Jpeg Compression

 

   Home  |   Prev  |   Next 

 

Loss Less Compression

The first data compression methods devised were loss-less. That is after compression and decompression you get back the original data.

These methods relied on the data being inefficiently coded in the first place to get good compression ratios. With a few exceptions as a general rule of thumb if the compression ratio is greater than 10:1  a loss-less method was not used. To improve compression ratios further lossy methods were developed. That is after compression and decompression you get back something that looks like the original data. For some applications it is important that the original data is restored in which case a loss-less method must be used.

For background information let's take a look at some of the simpler loss-less data compression ideas.

They basically take advantage of waste, unused values or inefficiently encoded data.

A simple example is English text with each character stored in an 8-bit byte. Data stored in a byte can hold 1 of 256 values. A typical text message is made up of 52 upper and lower case characters, 10 numbers, a dozen punctuation marks and a few control codes. Over half of the possible positions (values) are never used. In this case a 7-bit code (128 values) would be more efficient. Using a 7-bit codes instead of a  8-bit bytes would reduce the file size by ~12.5%. Not a very useful method for graphic images but illustrates a point.

Another idea is called Run Length Encoding. This takes advantage of long streams of identical data.

AAAAAAAHHCCCCCYYYYYYRRRRRRRRRR

could be re-encoded as  7A2H5C6Y10R   The number indicates the run length followed by the value of the run.

 In the case of binary data in a 1-bit monochrome image ( Fax machine )

00000011100001111111101

could be re-encoded as 634811 to indicate how many zeros and ones follow each other.
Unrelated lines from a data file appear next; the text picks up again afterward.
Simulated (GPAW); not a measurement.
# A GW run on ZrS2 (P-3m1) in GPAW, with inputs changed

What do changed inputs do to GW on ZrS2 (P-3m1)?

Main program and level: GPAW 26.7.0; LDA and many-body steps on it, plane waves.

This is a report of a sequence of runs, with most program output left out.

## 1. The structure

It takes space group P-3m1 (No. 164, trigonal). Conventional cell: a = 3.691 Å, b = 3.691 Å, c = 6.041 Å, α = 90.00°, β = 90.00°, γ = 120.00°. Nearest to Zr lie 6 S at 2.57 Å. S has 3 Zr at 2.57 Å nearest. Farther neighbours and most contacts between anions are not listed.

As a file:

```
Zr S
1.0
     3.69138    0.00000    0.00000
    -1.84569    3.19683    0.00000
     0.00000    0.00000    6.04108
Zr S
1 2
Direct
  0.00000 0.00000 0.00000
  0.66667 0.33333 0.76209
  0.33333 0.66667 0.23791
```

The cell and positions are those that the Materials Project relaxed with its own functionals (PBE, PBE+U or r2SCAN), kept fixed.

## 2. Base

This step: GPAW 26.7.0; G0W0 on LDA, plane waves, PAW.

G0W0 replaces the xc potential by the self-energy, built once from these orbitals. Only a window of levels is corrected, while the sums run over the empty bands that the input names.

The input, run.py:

Long streams of the same information it is telling us something we already know and therefore redundant. This information can be discarded.

There is a big disadvantage with the run length method when the data changes very rapidly

AHCYR

would be re-encoded as 1A1H1C1Y1R which is in fact larger than the original.

Rapidly changing data contains more information which needs to be retained by using more code.